Consider Sage in sausage−hogkillings.
I’d rare right up from the table and yodel
What are we living for if not for seasoning?
Time marks my mother’s call−
Go to the Store, please, Shub, for me a Lemon.
That Memory scents Pleasure’s squeezes for seasonings.
I return to the pecan tree again,
To the woodpecker-pocked bark and the gauzy worm-sack aplay,
My mind lost next to the orchard oriole’s nest,
The pending yellow young in glory to turn the male so black and chestnut
As to show the sun smoking far−far away a thing, fair,
Some feathers perching display the soul spangles in singing
I can hear clearly outlining three birds−large−
Maybe red-tailed hawks, certainly not eagles over Paul’s Hill−
It’s famous for sparrows and sassafras trees.
A squirrel’s at Susan’s red schoolhouse feeder.
A rat snake’s waiting for the martins to hatch.
The buzzard eyes the rabbit on the slope.
Down the hill at Rehobeth Church a picnic-table’s heavy−
Stew beef, steaks, chicken, barbecue
And one of those big-old-out-of-this-world pecan cakes:
1 cup raisins
½ cup bourbon
1 cup butter or margarine (softened)
2 ¼ cups sugar
3 ¼ cups all-purpose flour
1 teaspoon baking powder
½ teaspoon baking soda
1 ½ teaspoon nutmeg
1 cup buttermilk
2 cups coarsely-chopped pecans
That’s the first part, for The Thing’s never free: in the fall when brown leaves call
We’ll catch a glimpse of a jay picking an acorn from its cup.
I’ll get out the hammer and stroll to Greatgreatgrandpap George’s anvil.
It must be over 150 years old, for Pap George died in 1886
After he sold July, the Slave Girl in 1850 for $413.25.
To say no one can own anything’s a cliché.
Not even what we eat stays with us long.
So the names we are and the names we give to things and to each other
Do not last outside appearances.
I place a black walnut on the anvil and hit with hammer−hard.
The flavor’s already in my eyes.
I know, for I was that boy who cracked them for Mama Maytle.
I am the one who put the sheet under the tall pecan there at the Smith Tobacco Curing Barn
And brush-raised my “bream pole”−oh so long a reed for fishing−
I could see the planets moonlighting over the sheet
With nuts scattering brown-crash-thrashing on white−
Just an outdoor game to me, born at home, in the country,
Too far from the city of gymnasiums, tennis courts, ball parks, and pizza!
Together thence the butterfly leaves the sack of worms in the cherry on the edge.
April’s showers wash the pollen away
And leave me crying just about, my eyes running over,
After all−it’s not you I’m looking for−
I’m looking for my mind.
That recipe for Pecan Cake and the Praline Glaze (second part of instructions)
Maytle wrote on the back of a blank receipt for The Smithfield Herald.

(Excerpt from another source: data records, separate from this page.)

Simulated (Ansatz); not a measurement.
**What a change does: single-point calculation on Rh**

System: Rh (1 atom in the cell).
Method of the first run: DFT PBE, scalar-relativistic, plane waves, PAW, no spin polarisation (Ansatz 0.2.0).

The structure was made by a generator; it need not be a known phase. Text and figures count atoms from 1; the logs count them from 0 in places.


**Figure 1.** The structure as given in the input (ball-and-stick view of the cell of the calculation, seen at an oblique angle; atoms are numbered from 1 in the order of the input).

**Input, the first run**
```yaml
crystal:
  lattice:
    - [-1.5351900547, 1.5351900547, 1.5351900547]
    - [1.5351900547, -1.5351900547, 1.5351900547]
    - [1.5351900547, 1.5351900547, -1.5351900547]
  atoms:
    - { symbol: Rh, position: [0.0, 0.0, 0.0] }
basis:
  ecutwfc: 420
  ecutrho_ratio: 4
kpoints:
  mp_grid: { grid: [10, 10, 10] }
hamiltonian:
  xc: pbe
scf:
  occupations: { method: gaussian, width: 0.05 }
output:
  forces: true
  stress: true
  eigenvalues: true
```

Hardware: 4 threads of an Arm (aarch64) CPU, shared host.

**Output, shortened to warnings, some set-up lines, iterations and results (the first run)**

Now for that yummy epicurean glaze:
½ cup finely-packed brown sugar
¼ cup sugar
¼ cup butter or margarine
¼ cup whipping cream
½ cup pecan-halves
This pecan cake is, well, call it Allrecipes because it will grow wonder on your tongue.
Why the receipt Mama Maytle wrote down the words on has turned over the decades into her name and mine. She served as solicitor for thirty-five years. I got the job for her. I told a teacher at Cleveland High (Mrs. Diggs) about “my mother,” how she would be good at getting subscriptions because she was a good talker and because she was nice to people. I told
Mrs. Diggs I wanted to find a job for my mother−outside the home−as a Mother’s Day present.
Mrs. Diggs told her husband−Henry−who worked in the newspaper’s office and he put my mother’s name in for a job at The Herald.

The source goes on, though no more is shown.